A tradition where senators can approve or block US circuit and district court and US attorney nominees from their home states.
The Smashing Machine
Since 1917, the chair of the Senate Judiciary Committee has sent a blue “slip” of paper to the senators representing the home state of certain judicial nominees. The slip asks senators to indicate whether they approve or oppose a nominee. If one or both senators oppose a district court or US attorney nominee, the nomination process will not continue. Similarly, if a senator does not return a blue slip, the nomination is effectively paused. Circuit court nominees do not need this approval because these courts have jurisdiction over multiple states, but senators are still given blue slips for nominees to gauge their support.

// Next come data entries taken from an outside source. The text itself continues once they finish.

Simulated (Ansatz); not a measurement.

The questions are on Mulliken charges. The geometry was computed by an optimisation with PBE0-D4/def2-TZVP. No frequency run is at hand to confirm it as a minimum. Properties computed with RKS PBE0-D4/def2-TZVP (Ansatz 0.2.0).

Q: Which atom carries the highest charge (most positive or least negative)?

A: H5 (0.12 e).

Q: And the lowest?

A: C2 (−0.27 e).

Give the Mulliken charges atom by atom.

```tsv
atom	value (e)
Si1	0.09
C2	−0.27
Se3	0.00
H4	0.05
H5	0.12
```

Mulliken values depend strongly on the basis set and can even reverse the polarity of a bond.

Blue slips allow senators to exercise control over how federal laws are prosecuted and enforced in their home state, regardless of party affiliation. Blue slips are not a written part of the Judiciary Committee’s nor the Senate’s rules. It is one of many informal traditions that the Senate upholds.
Sentimental Value
The power of blue slips has waxed and waned in the century since the practice began. Because it is not a formal rule, the practice can be altered at any time by the Senate Judiciary Committee’s chair. The most recent change was instituted by current Chair Chuck Grassley (R-IA). In 2017, Grassley ended the requirement for circuit court nominees to secure positive blue slips from their home-state senators. He argued that these courts’ multi-state jurisdictions make a nominee’s home-state senators’ approval less relevant.
Various Judiciary Committee chairs have had varying views on blue slips over time, routinely shrinking and expanding this power. Negative blue slips are most often used by minority party senators as a check against an opposition party president’s power. The status of a nominee’s blue slips is rarely made public, and it is often a formality negotiated during private consultation with the Executive Branch before the blue slips are officially delivered.
One Battle After Another
President Trump’s second term has seen the most withdrawn nominees in the first year of any administration this century, partially due to Democrats utilizing the blue slip tradition to oppose nominees. The most high-profile use of blue slips is the failed nomination of Alina Habba to be US Attorney for the District of New Jersey. Habba represented Trump in several personal legal matters. She was appointed to the role in an acting capacity in March 2025, but Senators Andy Kim (D-NJ) and Cory Booker (D-NJ) opposed her nomination.
Using their blue slip privilege, the New Jersey senators blocked Habba’s nomination, and she was eventually required to leave her acting role after a legal battle. This led President Trump to call for blue slips to be eliminated for US attorney nominations, claiming the practice was unconstitutional. Senate Majority Leader John Thune (R-SD) and other Republican senators pushed back, citing their use of blue slips to block former President Joe Biden’s judicial nominees.